Mercury spacecraft profile with dimensions. (NASA)
The Mercury spacecraft, Friendship 7, was built by McDonnell Aircraft Corporation, St. Louis, Missouri. It was the 13th Mercury capsule built. Designed to carry one pilot, it could be controlled in pitch, roll and yaw by steam thrusters fueled by hydrogen peroxide. The Mercury was 7 feet, 2.83 inches (2.206 meters) long, not including its retro rocket pack. The spacecraft was generally conical, and had a maximum diameter of 6 feet, 2.50 inches (1.885 meters). It weighed 2,700 pounds (1,224.7 kilograms) at launch.
Diagram of Atlas LV-3B (Space Launch Report)
The rocket, a “1-½ stage” liquid-fueled Atlas LV-3B, number 109-D, was built by the Convair Division of General Dynamics at San Diego, California. It was developed from a U.S. Air Force SM-65 Atlas D intercontinental ballistic missile, modified for use as a “man-rated” orbital launch vehicle.

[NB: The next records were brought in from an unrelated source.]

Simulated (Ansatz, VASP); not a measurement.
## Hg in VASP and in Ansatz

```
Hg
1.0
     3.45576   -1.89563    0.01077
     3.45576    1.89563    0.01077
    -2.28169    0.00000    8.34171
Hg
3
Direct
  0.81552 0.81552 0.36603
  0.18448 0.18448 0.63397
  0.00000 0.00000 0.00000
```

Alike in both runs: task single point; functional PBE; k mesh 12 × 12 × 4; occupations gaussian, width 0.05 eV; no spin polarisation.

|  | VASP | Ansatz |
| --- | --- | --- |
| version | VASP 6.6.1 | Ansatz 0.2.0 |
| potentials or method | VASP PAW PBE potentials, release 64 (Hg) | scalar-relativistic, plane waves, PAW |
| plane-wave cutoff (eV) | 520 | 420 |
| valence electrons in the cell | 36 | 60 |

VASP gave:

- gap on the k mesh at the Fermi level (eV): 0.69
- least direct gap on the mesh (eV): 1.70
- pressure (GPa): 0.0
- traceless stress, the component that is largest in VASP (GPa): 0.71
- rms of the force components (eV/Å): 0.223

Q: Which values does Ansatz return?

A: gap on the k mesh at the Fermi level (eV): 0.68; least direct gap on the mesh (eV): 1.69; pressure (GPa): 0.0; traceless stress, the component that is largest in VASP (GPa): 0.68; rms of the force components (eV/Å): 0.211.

The LV-3B was 65 feet (19.812 meters) long from the base to the Mercury adapter section, and the tank section is 10 feet (3.038 meters) in diameter. The complete Mercury-Atlas orbital launch vehicle is 93 feet (28.436 meters) tall, including the escape tower. When ready for launch it weighed approximately 260,000 pounds (118,000 kilograms) and could place a 3,000 pound (1,360 kilogram) payload into low Earth orbit.
The Atlas’ three engines were built by the Rocketdyne Division of North American Aviation, Inc., at Canoga Park, California. Two Rocketdyne LR89-NA-5 engines and one LR105-NA-5 produced 341,140 pounds (1,517.466 kilonewtons) of thrust. The rocket was fueled by a highly-refined kerosene, RP-1, with liquid oxygen as the oxidizer.
Friendship 7 is displayed at the Smithsonian National Air and Space Museum.
John Glenn’s Mercury spacecraft, Friendship 7, on display at the Smithsonian Institution National Air and Space Museum. (Photo by Eric Long, National Air and Space Museum, Smithsonian Institution.)
NEAR/Delta II D232 lifts off from Cape Canaveral Air Force Station Launch Complex 17 at 3:43 a.m., EST, 17 February 1996. (NASA)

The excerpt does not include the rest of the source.